How would you explain radicals and their processes?

Radicals are reactive species that can rapidly degrade contaminants. Three areas of research are essential for me in this topic:

1) how to detect them?
2) how exactly do they react with contaminants
and 3) how to produce them in large quantities using inexpensive and environmentally friendly methods.
There are more research problems, of course, but these are of particular interest to me.

What do you enjoy most about your science?

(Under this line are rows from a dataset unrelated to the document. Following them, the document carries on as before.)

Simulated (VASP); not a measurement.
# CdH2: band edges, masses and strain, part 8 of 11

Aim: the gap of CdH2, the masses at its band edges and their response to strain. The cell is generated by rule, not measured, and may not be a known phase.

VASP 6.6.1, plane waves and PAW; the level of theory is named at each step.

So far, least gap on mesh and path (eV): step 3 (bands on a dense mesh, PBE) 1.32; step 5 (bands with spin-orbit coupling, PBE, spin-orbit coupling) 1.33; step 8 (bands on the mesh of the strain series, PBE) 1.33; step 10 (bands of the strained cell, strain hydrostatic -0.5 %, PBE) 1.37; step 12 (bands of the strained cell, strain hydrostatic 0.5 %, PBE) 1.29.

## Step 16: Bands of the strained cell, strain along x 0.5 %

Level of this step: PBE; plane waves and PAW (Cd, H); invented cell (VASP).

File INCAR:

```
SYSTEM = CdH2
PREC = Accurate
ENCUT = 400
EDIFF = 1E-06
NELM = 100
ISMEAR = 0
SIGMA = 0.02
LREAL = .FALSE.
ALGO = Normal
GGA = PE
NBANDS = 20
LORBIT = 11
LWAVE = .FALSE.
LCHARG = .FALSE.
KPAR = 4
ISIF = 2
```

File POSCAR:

The best part is comparing experiments with theoretical models. For example, radicals react quickly, so it is challenging to study their reactions experimentally. Theoretical calculations (using only a standard computer) can help to understand the exact course of the reaction. Of course, it is not only radical reactions that can be studied theoretically; for example, the chemistry of materials as well as the adsorption/complexation process can be better understood in this way. This is one of the topics I am working on in the project of Assoc. Prof. Michal Řezanka (cyclodextrin complexes with persistent organic pollutants). This kind of work is also appealing to me.

 

Since spring 2023, he has been leading one of the largest teams at CXI - the Environmental Chemistry Department. What does your department do?

Our department has two main thrusts: 1. is analytical services provided by a primarily accredited laboratory. 2. is research into innovative water analysis and purification processes.

 

What are your specific services and activities?

The accredited laboratory provides a wide range of chemical analyses and is accredited by the CIA. The laboratory focuses on services for research projects at the University, as well as for partner institutions, and is also available to the public, particularly in the areas of drinking water analysis and wastewater analysis. The second strand is partly linked to the accredited laboratory but is slightly more research oriented - our chromatography laboratory. Here, for example, we analyse pollutants that are absorbed by plants from groundwater, and in addition we develop various sorbents for analytical applications.
We also have a laser laboratory where our main research focus is laser fabrication of colloids. The most concise way to describe this is that we irradiate a solid substance with a laser and release nanoparticles, which we later separate. These nanoparticles can later be used in the environmental catalysis laboratory, where we mainly focus on investigating the catalytic removal of pollutants (from wastewater) and the catalytic synthesis of chemicals. We are also working on the green synthesis of sophisticated catalysts for various environmental applications. The latter two groups use the services of the former two groups - accredited and chromatographic laboratories.

 

Who are your collaborators? How big is your team?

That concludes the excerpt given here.